That is not a small bounce. Going from six to 20 means the subdivision did not just recover, it reopened the door to the kind of visibility that had been missing. Trey Lance was one of the five FCS players selected in 2021, and his profile was part of the reason the subdivision stayed on the radar even in a thin year. In the 2020 class, the six names included Jeremy Chinn, Adam Trautman, Isaiah Coulter, Lachavious Simmons, Ben DiNucci and Derrek Tuszka, a reminder that a small class can still produce real NFL players.

The numbers dipped and rose again after that. NCAA.com reported 10 FCS players in 2023, 11 in 2024 and eight former FCS players in 2025. Those totals do not scream stability, but they do prove the lane is still open.

Why 2024 and 2025 matter more than the raw totals

The 2024 draft was especially important because it exposed how thin the top end can get in a given year. NCAA’s recap says 11 former FCS players were selected, and none went in the first or second round, the first time that had happened since 2009. Holy Cross lineman C.J. Hanson was the final FCS player taken that year, which says plenty about how quickly the subdivision can move from headline-grabbing to quietly durable.

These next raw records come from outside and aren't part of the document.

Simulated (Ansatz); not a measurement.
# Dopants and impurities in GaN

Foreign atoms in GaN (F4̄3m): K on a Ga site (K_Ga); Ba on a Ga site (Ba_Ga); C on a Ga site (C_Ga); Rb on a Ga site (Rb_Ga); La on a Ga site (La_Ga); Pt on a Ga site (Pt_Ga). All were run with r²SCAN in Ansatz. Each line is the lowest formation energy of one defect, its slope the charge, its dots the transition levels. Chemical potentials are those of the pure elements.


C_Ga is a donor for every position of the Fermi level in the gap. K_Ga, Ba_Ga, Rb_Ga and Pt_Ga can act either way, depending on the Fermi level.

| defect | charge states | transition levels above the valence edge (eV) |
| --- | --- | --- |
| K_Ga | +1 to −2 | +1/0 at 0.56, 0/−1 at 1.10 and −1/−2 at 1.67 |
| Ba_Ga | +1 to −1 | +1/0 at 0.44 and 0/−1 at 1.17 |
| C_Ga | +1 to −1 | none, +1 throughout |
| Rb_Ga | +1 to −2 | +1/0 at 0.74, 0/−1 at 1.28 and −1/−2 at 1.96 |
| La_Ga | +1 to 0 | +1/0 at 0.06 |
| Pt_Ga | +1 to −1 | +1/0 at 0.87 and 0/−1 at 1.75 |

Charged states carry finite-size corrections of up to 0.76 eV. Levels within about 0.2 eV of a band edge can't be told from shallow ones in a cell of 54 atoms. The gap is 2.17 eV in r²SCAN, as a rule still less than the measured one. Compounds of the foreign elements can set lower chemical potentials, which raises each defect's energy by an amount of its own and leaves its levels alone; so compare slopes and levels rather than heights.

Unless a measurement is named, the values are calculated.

Then 2025 pushed the conversation back up again. Eight former FCS players were selected, led by North Dakota State offensive lineman Grey Zabel at No. 18 overall to Seattle. Zabel was the first FCS player selected in the 2025 draft and the class included one first-rounder, which matters because the first round is still the clearest proof that FCS talent can rise above the skepticism attached to smaller-school labels.

The bigger tracker, though, showed 15 total selections in 2025. That gap matters. It suggests the tracker is counting some players through an FCS-to-FBS lens or by school affiliation rather than only by where they finished, which is exactly the kind of detail that makes draft totals slippery in the transfer era.

Transfers are changing how the pipeline is counted

This is where modern roster movement changes the story. Some prospects now get counted in both the school they played for and the subdivision they represented at draft time, which means the definition of an FCS draft pick is not as tidy as it used to be. That does not make the pipeline less real; it makes it harder to read with a simple glance at the total column.

The tracker’s transfer column matters because the talent movement is no longer one-directional. Players move up, move around and rebrand their draft case before the NFL ever turns the card in. That is why a name like Grey Zabel can anchor a draft class for North Dakota State, while other recent names such as Kiran Amegadjie, Jalyx Hunt and Mason McCormick reflect how widely the league is scanning for FCS value.

What the first round says about the ceiling

The FCS is not just a late-round factory. NCAA.com says 24 FCS players have been selected in the first round since the subdivision began in 1978, and that is the number programs really sell when they talk to recruits and donors. A first-rounder changes the pitch overnight, because it proves that the subdivision can still produce premium NFL talent, not just developmental depth.

That is why Grey Zabel going No. 18 overall mattered beyond one player. It gave the 2025 class a high-end face after 2024 failed to land a first- or second-round pick, and it reminded everyone that one elite evaluation can swing a whole narrative. The ceiling remains intact even when the floor gets shaky.

What the swings mean for FCS programs

The practical lesson for FCS programs is not to market volume, but to market proof. A strong draft year gives coaches a stronger case that their development pipeline is visible to the league, while a weak year forces them to lean harder on individual success stories and transfer paths. When the total jumps from six to 20 or falls back into the low teens, the message to recruits is simple: visibility is earned, not guaranteed.

That is why the subdivision remains a useful, if unpredictable, NFL supply line. HERO Sports says 198 FCS players were drafted from 2013 through 2025, which is enough volume to keep NFL scouts returning every spring. But the real lesson is the volatility itself: the FCS can look quiet for a year, then suddenly hit with a class that reminds everyone the talent is still there, waiting to be found.